How libavif Handles HEIF Spatial Grid Images

This article explores how the open-source library libavif processes spatial grid images as defined by the High Efficiency Image File Format (HEIF) specification. It covers the mechanisms libavif uses to decode grid-based image items into a single seamless image, how it encodes large images into tiled grids to optimize performance, and how it ensures compliance with the underlying ISO/IEC 23008-12 standard.

Understanding Spatial Grids in HEIF

The HEIF specification allows an image to be represented as a spatial grid of smaller, independently encoded image items (tiles). Rather than encoding a massive image as a single, resource-heavy bitstream, the image is divided into a 2D grid of rows and columns.

In the HEIF container structure, this is represented by a specific item type called gird (Grid Image Item). The grid item itself does not contain compressed pixel data; instead, it contains metadata defining the output width and height, the number of rows and columns, and references to the individual input image items that make up the tiles.
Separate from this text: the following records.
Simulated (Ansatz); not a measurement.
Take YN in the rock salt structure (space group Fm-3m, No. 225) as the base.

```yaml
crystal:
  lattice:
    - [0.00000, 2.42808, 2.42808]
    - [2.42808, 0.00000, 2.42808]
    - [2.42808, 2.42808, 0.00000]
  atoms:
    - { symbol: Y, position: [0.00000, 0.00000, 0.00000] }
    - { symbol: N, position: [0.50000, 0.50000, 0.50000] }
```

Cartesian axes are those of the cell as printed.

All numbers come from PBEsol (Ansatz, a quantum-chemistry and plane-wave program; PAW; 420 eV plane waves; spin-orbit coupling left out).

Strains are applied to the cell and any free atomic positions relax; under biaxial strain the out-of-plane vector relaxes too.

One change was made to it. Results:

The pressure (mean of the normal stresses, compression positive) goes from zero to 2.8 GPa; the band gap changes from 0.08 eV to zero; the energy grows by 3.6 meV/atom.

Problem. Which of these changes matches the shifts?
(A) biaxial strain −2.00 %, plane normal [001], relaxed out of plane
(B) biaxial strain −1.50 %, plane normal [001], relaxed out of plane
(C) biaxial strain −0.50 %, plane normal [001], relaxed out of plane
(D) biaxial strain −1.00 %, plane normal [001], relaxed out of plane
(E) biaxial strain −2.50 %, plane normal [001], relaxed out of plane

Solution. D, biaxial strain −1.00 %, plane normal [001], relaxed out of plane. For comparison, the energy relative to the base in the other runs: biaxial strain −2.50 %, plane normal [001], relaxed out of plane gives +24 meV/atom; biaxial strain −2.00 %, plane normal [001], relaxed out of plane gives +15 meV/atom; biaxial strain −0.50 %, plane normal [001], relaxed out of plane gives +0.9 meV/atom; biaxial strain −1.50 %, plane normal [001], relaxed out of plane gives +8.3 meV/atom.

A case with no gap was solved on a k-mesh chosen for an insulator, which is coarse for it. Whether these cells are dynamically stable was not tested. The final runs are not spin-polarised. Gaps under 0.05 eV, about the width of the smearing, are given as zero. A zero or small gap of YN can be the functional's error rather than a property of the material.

How libavif Decodes Grid Images

When libavif parses an AVIF file (which uses the HEIF container structure), it handles spatial grids through a structured, multi-step pipeline:

Parser Identification: The libavif demuxer parses the ISOBMFF (ISO Base Media File Format) box structure. If the primary item is of type gird, the library identifies it as a spatial grid image rather than a single coded image.
Metadata Validation: The library extracts the grid configuration from the gird item payload. It validates critical parameters, including the number of rows and columns, the target output dimensions, and the references to the individual tile items. libavif checks that the tiles are laid out correctly and that their combined dimensions match or exceed the declared canvas size (handling any necessary cropping for edge tiles).
Tile Decoding: libavif utilizes its configured AV1 decoder backend (such as dav1d or aom) to decode the individual tiles. Depending on the library configuration and the decoder’s capabilities, these tiles can be decoded sequentially or in parallel. Parallel decoding of grid tiles significantly improves performance on multi-core processors.
Reassembly: Once decoded, the individual pixel buffers of the tiles are stitched together in memory into a single, continuous frame buffer representing the final image. Any padding on the rightmost or bottommost tiles is cropped out according to the dimensions specified in the grid metadata.

How libavif Encodes Grid Images

libavif also supports creating grid images. This is particularly useful for very large images (such as 8K resolutions or higher) where decoding a single massive AV1 frame would exceed the hardware limitations or memory profiles of mobile and low-power devices.

During encoding, the user or application can specify grid parameters (specifically, the number of columns and rows) via the API or command-line tools like avifenc.

Image Splitting: libavif takes the input image and divides it into the requested number of horizontal and vertical tiles.
Parallel Encoding: Each tile is encoded independently as an AV1 image item. This process can be heavily threaded, allowing different CPU cores to compress different parts of the image simultaneously, resulting in faster encoding speeds.
Container Assembly: The encoder writes the individual AV1 bitstreams into the AVIF container as standard image items. It then constructs the gird item, linking the tiles together and writing the necessary spatial relationship metadata so that any compliant HEIF/AVIF reader can reconstruct the image.